Images

HELLS CANYON

Images Oregon Images Idaho

Images

Hells Canyon is 7900 feet deep, more than a quarter mile deeper than the Grand Canyon.

North America’s deepest canyon, site of the second-largest flood in history

The Grand Canyon is the most famous canyon in North America, but it’s not the deepest. That distinction goes to Hells Canyon, a 7900-foot-deep chasm on the border between Oregon and Idaho. From high above, it looks like a narrow rip through layers of jagged, dark rock. The rocks that make up the walls of Hells Canyon have a diverse geologic history that includes tectonic crashes, large-scale volcanism, and catastrophic floods.

Between 130 million and 17 million years ago, a series of tectonically driven collisions with offshore landmasses and islands helped build the west coast of North America. This time period was also punctuated by vigorous volcanic activity in what is now the Pacific Northwest, including Oregon, Idaho, and Montana. The tremendous flood basalts produced by these widespread eruptions resulted in volcanic flows so thick, they formed a high plateau called the Columbia River Basalt Group. Around 6 million years ago, the Snake River changed course and began cutting down into this plateau, forming Hells Canyon. Originally, the river ran south, but at some point, uplifting tectonic forces tipped the flow of the river toward the north. Most of the canyon carving took place over the last 2 million years, a result of melting glaciers and most recently because of a single catastrophic event, the Lake Bonneville flood.

Images

One of the best ways to see Hells Canyon is from the Snake River, which cut this deep canyon over the past 6 million years.

Images

The Snake River lives up to its sinuous name through the deep gorge of Hells Canyon. The benches above the river were carved out all at once by the Lake Bonneville flood, around 14,500 years ago.

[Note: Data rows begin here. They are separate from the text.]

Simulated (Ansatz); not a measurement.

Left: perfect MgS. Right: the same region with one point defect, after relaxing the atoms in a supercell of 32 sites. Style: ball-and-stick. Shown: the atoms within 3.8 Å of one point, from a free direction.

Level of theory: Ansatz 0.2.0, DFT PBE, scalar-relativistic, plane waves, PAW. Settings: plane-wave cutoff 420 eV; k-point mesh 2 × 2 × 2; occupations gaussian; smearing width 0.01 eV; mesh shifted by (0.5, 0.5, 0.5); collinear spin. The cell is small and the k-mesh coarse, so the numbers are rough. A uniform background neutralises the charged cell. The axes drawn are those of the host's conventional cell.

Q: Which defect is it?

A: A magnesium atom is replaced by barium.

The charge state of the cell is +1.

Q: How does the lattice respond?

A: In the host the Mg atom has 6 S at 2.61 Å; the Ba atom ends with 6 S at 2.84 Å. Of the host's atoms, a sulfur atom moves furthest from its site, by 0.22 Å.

Some 30,000 years ago, Lake Bonneville covered a huge region in the vicinity of Utah’s Great Salt Lake. Around 14,500 years ago, geological activity caused the lake to take on waters from a redirected river, raising Lake Bonneville’s water level to the point that it topped a natural dam at Red Rock Pass in what is now eastern Idaho. The resulting megaflood is the second-largest flood in the geologic record; more than 15 million cubic feet per second of water poured over the Snake River Plain at speeds up to seventy miles per hour. When this wall of water reached the already deep and narrow Hells Canyon, the erosive hydrologic power significantly increased the size of the canyon, creating the impressive passage we see today.

The canyon’s oldest rocks are exposed in the northern stretches of the canyon, where the Snake River has cut deeper into the geologic layers, revealing 300-million-year-old volcanic rocks that originally erupted at the bottom of the Pacific Ocean. Younger coral reefs built on top of these volcanic layers are seen in the middle stretches of the canyon, where steep gray limestone walls line the river. Also exposed are remnants of the islands that had earlier collided with and helped build the west coast of North America.

Images

Hells Canyon appears in the middle of this satellite image, running north to its junction with the Imnaha River.

Images

FLIGHT PATTERN

The narrow gouge in the terrain that is Hells Canyon can be seen on flights to Lewiston or Boise, Idaho. The canyon creates a portion of the border between Idaho and Oregon.